In the Winter of 2010, I was on a train crossing the Hawkesbury river on the way to my job in Sydney. I had my headphones blaring (I would have been listening to either Neil Young’s Comes a Time or Hold Time by M. Ward, as those were my train riding albums) and I was knitting an iPod cover in the shape of a crocodile. Every now and then I’d look up from my work to check on the journey’s progress and enjoy the scenery out the window. Once when I looked up, the old lady sitting across from me mouthed something and smiled. I’m a terrible lip reader so the headphones came out to sit on my lap. She was saying something along the lines of “It’s so lovely to see a young man knitting.” Sadly her husband continued to stare out the window and didn’t add to the ensuing conversation.
One of our awesome bloggy neighbours, Raynor from The Shy Lion, was in the paper over the weekend. It was an article all about people who do things that defy gender stereotypes. They interviewed Raynor because, like me, he is a man who knits and crochets. Reading the article got me thinking about being a man and a crafter, and it reminded me of the friendly old lady and her less friendly husband.
It’s really interesting to see people’s reactions when I tell them I knit and crochet. Women usually love it. I’ve had mothers tell me I should sell knitted items for babies and I’ve even had old ladies ask me for help with their technique. Men tend to have more mixed reactions. Some guys think it’s cool (though perhaps a little bit quirky) but in my experience, the older the gentleman, the less comfortable they are with the idea of a guy who does something so… “feminine”. A good friend of mine once said “you’re pretty gay for a straight guy” and I think that sentence sums up a lot of people’s attitudes pretty accurately.
I find it strange how certain activities are considered to be either masculine or feminine. People always assume that Katie must have taught me to knit and crochet when in fact, it was the other way around. Despite the fact we are supposed to live in a time of gender equality, it seems many of us still base our perceptions of people on an outdated model of “male” and “female”. Knitting and crochet are seen as feminine activities (even though as little as 600 years ago, only men were taught how to knit!) and I like the fact that when people find out I crochet and knit, it makes them question their judgements, stereotypes and assumptions a little bit.

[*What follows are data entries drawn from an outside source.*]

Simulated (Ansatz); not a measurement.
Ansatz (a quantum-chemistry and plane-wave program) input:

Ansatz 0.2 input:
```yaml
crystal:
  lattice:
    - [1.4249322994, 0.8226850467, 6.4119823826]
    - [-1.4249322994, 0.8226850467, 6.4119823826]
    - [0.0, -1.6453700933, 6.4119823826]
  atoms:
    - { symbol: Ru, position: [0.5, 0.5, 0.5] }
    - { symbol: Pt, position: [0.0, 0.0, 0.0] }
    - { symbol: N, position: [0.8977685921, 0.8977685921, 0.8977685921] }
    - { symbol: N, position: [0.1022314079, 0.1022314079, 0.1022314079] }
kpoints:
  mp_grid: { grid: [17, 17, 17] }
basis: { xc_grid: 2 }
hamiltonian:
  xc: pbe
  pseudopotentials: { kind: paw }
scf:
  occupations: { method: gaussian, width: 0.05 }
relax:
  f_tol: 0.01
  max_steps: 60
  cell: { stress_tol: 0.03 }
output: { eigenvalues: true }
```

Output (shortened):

It makes me sad to think that these gender stereotypes, so deeply ingrained in our society, may hinder people from pursuing activities that they might really enjoy. I think the worst time for this is when we’re teenagers and we so badly just want to fit in. My Nanna taught me to knit when I was just a kid and I’m thankful that she got to teach me those skills before I became too self conscious about doing something that others might not think appropriate for “a big strong man.” I’m also really glad that Katie has always thought it was awesome, rather than girly or weird. Knitting and crocheting has become a massive part of who I am and if it hadn’t been for the supportive and open-minded people in my life, I may have been too afraid of judgement to try it.
It’s really encouraging to find other men who knit. It turns out, there are lots of us out there! Websites like Ravelry have made it a lot easier to find men who share the same hobby (such as my favourite man-bloggers Raynor, Robbie and Tony) and I hope that as time goes on, we’ll see more and more men in the craft world. After all, as Katie just pointed out to me, knitting as all about taking the fleece from a wild animal and using nothing but your bare hands and two sticks to create things for keeping yourself warm. What could be more “manly” than that?